Bybit and Block Scholes Report Hail Donald Trump as America’s Crypto President

CN
14 hours ago

Bybit, a cryptocurrency exchange, and Blocks Scholes published their latest institutional report with key takeaways from the U.S. election and the crypto market’s reaction to America’s first “crypto president.”

The publication noted that institutional investors have developed a desire to acquire more bitcoin with promising economic conditions, and potential rate reductions all favorably influencing bitcoin’s future, given its growing link with macro assets. The report analysis also showed bitcoin ETFs as the main drive for institutional adoption of bitcoin.

Examining Donald Trump‘s run to victory, the analysis looked at Trump’s embrace of bitcoin and the crypto industry, marking this election cycle as the first in which crypto played an important role.

Bybit and Block Scholes Report Hail Donald Trump as America's Crypto President

Crypto companies used crypto political action committees (PACs) like Fairshake to donate almost $119 million to the federal campaigns of 2024. This inflow of cash accounted for 48% of all corporate funds used toward the election, illustrating the industry’s expanding power and role in politics. As a result, several newly elected members of both chambers of the 119th Congress are expected to play a major role in redefining the regulatory environment for cryptocurrencies and digital assets.

This embrace of the crypto industry by President Trump has seen BTC’s price surge from about $70,000 to over $95,000 in a matter of weeks, post-election. This volatility is viewed as a wider reflection of market emotion that is in line with positive political events rather than just being speculative.

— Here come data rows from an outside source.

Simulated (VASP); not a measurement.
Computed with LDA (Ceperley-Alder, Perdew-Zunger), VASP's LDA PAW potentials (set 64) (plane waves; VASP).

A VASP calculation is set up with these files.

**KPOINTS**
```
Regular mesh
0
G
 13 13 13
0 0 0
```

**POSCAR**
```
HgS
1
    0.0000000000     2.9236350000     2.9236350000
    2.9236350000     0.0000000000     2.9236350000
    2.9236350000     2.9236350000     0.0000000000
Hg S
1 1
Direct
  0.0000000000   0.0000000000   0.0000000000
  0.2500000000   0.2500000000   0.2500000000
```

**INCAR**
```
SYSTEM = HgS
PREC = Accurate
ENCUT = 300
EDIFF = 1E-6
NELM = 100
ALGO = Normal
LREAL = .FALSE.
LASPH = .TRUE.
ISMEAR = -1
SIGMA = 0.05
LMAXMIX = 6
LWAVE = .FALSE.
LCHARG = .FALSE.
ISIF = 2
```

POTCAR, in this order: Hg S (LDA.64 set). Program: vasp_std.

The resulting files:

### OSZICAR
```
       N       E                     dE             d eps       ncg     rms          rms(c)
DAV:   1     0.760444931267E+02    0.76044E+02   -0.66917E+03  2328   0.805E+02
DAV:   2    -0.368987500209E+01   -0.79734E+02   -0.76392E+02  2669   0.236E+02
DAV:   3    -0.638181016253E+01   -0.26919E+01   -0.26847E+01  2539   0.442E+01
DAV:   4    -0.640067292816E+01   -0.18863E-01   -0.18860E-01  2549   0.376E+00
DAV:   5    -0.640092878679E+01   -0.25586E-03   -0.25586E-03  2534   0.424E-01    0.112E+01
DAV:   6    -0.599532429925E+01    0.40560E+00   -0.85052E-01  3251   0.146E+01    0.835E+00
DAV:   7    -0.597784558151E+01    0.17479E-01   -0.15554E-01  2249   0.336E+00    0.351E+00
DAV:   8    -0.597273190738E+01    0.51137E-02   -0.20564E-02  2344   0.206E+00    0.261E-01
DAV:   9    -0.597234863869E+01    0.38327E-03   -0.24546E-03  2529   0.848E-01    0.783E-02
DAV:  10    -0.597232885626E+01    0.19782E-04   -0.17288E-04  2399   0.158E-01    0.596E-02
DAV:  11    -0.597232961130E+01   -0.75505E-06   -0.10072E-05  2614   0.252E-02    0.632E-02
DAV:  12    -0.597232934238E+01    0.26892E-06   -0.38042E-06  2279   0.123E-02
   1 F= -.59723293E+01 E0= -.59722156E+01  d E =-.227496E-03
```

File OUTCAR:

Due of bitcoin’s dominance of the crypto market with over 50% market share, BTC rallies frequently involve possible gains in altcoins such as SOL and ETH. The dominance of Bitcoin has historically peaked during bull markets, after which investors move their money to altcoins in search of larger profits.

The report concludes by looking at the post-election drivers of the cryptocurrency markets in Q4 2024, ranging from the pace of rate cuts by the Federal Reserve to regulations for digital assets becoming more transparent and advantageous under a Republican-controlled U.S. Congress, which would encourage investment and innovation in the industry.